Update translations (optional)

  • Install locales. Run the command and then use the arrow key to search for "de_DE.UTF-8 UTF-8" and "de_DE ISO 8859-1" and select with the space bar. Tab to OK and confirm with Enter. Select "de_DE.UTF-8" as standard.
    sudo dpkg-reconfigure locales
    
  • In another terminal the docker dev environment needs to be started
    • cd ../docker/
    • docker compose --profile dev up
  • Update translations
    export FLASK_APP="manage.py"
    flask babel-refresh
    flask babel-compile
    

Start databases and other background services

    cd docker/
    docker compose --profile dev up

Start the python backend (flask)

  • Then repeat these commands from the initial setup in another terminal:
    cd ./bielefeldGEOCLIENT 
    source muni_venv/bin/activate
    
  • FLASK_APP="munimap.application:create_app()" FLASK_RUN_HOST=0.0.0.0 FLASK_RUN_PORT=5000 flask run

With different config and JAVA_HOME (for mapfish cli) set:

  • FLASK_MUNIMAP_CONFIG=dev/configs/munimap.conf FLASK_APP="munimap.application:create_app()" JAVA_HOME=/usr/lib/jvm/java-8-openjdk-amd64/ FLASK_RUN_HOST=0.0.0.0 FLASK_RUN_PORT=5000 flask run --debug
  • FLASK_MUNIMAP_CONFIG=../munimap-conf/munimap-app/configs/munimap-local-dev.conf FLASK_APP="munimap.application:create_app()" JAVA_HOME=/usr/lib/jvm/java-8-openjdk-amd64/ FLASK_RUN_HOST=0.0.0.0 FLASK_RUN_PORT=5000 flask run --debug

Compile the frontend

and finally the client (javascript) source can be watched via(ran in the root folder, i.e, bielefeldGEOCLIENT):

nvm use
npm ci
npm start

Access the application

The application should now be available via http://localhost:5000/ (Proxied to http://localhost/).

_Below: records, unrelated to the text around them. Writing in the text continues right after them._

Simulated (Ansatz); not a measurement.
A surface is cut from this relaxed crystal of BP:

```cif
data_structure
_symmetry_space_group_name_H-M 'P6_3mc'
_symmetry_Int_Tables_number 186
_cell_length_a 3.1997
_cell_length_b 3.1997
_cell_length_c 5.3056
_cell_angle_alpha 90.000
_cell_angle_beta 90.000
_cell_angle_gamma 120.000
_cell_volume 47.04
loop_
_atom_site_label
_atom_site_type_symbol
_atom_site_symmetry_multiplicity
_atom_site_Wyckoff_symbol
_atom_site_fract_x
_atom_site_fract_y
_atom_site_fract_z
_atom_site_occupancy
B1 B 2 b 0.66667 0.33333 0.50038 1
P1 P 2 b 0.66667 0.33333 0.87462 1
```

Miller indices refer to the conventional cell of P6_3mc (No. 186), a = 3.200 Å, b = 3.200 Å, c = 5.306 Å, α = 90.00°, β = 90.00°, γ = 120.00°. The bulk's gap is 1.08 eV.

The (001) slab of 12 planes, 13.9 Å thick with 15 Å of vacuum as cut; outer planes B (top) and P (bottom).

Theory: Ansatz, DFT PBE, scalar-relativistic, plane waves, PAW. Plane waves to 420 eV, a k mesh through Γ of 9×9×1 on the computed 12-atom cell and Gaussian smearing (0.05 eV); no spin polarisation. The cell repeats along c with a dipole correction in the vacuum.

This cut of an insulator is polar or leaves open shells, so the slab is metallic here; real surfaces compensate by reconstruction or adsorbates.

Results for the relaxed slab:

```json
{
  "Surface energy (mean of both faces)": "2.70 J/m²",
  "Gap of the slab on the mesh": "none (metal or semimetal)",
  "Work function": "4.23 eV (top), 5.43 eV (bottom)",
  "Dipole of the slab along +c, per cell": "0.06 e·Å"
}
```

The docs are available via http://localhost:8082/ (Proxied to http://localhost:4000)

Start print queue/broker (make sure to adjust the path to printqueue.sqlite according to PRINT_QUEUEFILE):

  • JAVA_HOME=/usr/lib/jvm/java-8-openjdk-amd64/ python -m munimap.queue.worker -q /tmp/printqueue.sqlite -l dev/configs/logging.yaml

If you are running the dev setup and the prod setup after each other it can be that some of the permissions are not fitting. Try

sudo chmod -R a+rwx munimap/assets/
sudo chmod -R a+rwx dev/data/

Note: Other commands are also set in the manage.py. You can check which commands exist by running FLASK_APP=manage.py flask --help

Run alembic to upgrade to latest revision

While the database is up, run from the bielefeldGEOCLIENT folder:

alembic upgrade head

To create and apply a revision run:

# adjust model
alembic revision --autogenerate -m "<migration name>"
sudo chown -R "$USER" munimap/alembic/versions/*.py
# adjust migration
alembic upgrade head

Working with the docker container

docker compose -f docker/docker-compose.yaml build munimap-app

Running the whole environment in docker (Current code changes might not be reflected).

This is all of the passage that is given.